Creating a linear regression model for each group in a column

I refer to this answer: https://stackoverflow.com/a/65076441/14436230

I am trying to predict the "Education" value for 2019 using past values for each year, using lm(Education ~ poly(TIME,2)).

However, I will have to apply this lm named function(TIME) to each "LOCATION", which I was able to create separate lm for each LOCATION in m.

Following the answer in the link attached, I was able to run my code until my_predict. When I run sapply , I get an error Error in UseMethod("predict") : no applicable method for 'predict' applied to an object of class "list"

Can someone advise me on my mistake? I will really appreciate any help.


linear_model <- function(TIME) lm(Education ~ poly(TIME,2), data=table2)

m <- lapply(split(table2,table2$LOCATION),linear_model)

new_df <- data.frame(TIME=c(2019))

my_predict <- function(TIME) predict(m,new_df)

sapply(m,my_predict)   #error here

EDIT:

I am now able to predict education values for each "LOCATION" for 2020 and 2021 as shown below.

linear_model <- function(x) lm(Education ~ TIME, x)
m <- lapply(split(tableLinR,tableLinR$LOCATION),linear_model)
new_df <- data.frame(TIME=c(2020, 2021), row.names = c ("2020.Education", "2021.Education"))
my_predict <- function(x) predict(x,new_df)
result <- sapply(m,my_predict)

However, I actually wish to do this for more Independent Variables (e.g. Education, GDP, Hoursworked, PPI etc.) as shown in my column header:

Can someone advise me on how do I create a loop for my code to create a dataframe with the predicted values? I have struggled for so many hours but failed to do so.

Solution

You have some mistakes in the syntax of your functions. Functions are usually written as function(x), and then you substitute the x with the data you want to use it with.

For example, in the linear_model function you defined, if you were to use it alone you would write:

linear_model(data)

However, because you are using it inside the lapply function it is a bit more tricky to see. Lapply is just making a loop and applying the linear_model function to each of the data frames you obtain from split(table2,table2$LOCATION).

The same thing happens with my_predict.

Anyway, this should work for you:

linear_model <- function(x) lm(Education ~ TIME, x)

m <- lapply(split(table2,table2$LOCATION),linear_model)
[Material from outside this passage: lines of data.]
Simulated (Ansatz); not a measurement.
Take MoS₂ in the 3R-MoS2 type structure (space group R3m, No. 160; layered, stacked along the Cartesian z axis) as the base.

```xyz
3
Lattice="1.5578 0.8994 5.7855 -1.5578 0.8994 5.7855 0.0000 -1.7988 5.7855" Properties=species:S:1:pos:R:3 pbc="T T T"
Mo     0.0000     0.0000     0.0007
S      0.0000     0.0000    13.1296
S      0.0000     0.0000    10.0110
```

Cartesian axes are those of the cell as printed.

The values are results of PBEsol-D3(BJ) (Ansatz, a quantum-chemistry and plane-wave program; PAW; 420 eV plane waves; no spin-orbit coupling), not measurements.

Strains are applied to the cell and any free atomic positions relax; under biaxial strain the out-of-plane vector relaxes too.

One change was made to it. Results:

new_df <- data.frame(TIME=c(2019))

my_predict <- function(x) predict(x,new_df)

sapply(m,my_predict)

ANSWER TO THE EDIT

There are probably more efficient ways of looping the prediction, but here is my approach:

pred_data <- list()

for (i in 3:6){
   linear_model <- function(x) lm(x[,i] ~ TIME, x)
   m <- lapply(split(tableLinR,tableLinR$LOCATION),linear_model)
   new_df <- data.frame(TIME=c(2020, 2021), row.names = c("2020", "2021"))
   my_predict <- function(x) predict(x,new_df)
   pred_data[[colnames(tableLinR)[i]]] <- sapply(m,my_predict)
 }

 pred_data <- melt(pred_data)
 pred_data <- as.data.frame(pivot_wider(pred_data, names_from = L1, values_from = value))

First you create an empty list where you will be saving the outputs of your loop. In for (i in 3:4) you put the interval of columns you want a prediction from. The result pred_data is a list that you can transform into a data frame in different ways. With melt and pivot_wider you obtain a format similar to your original data.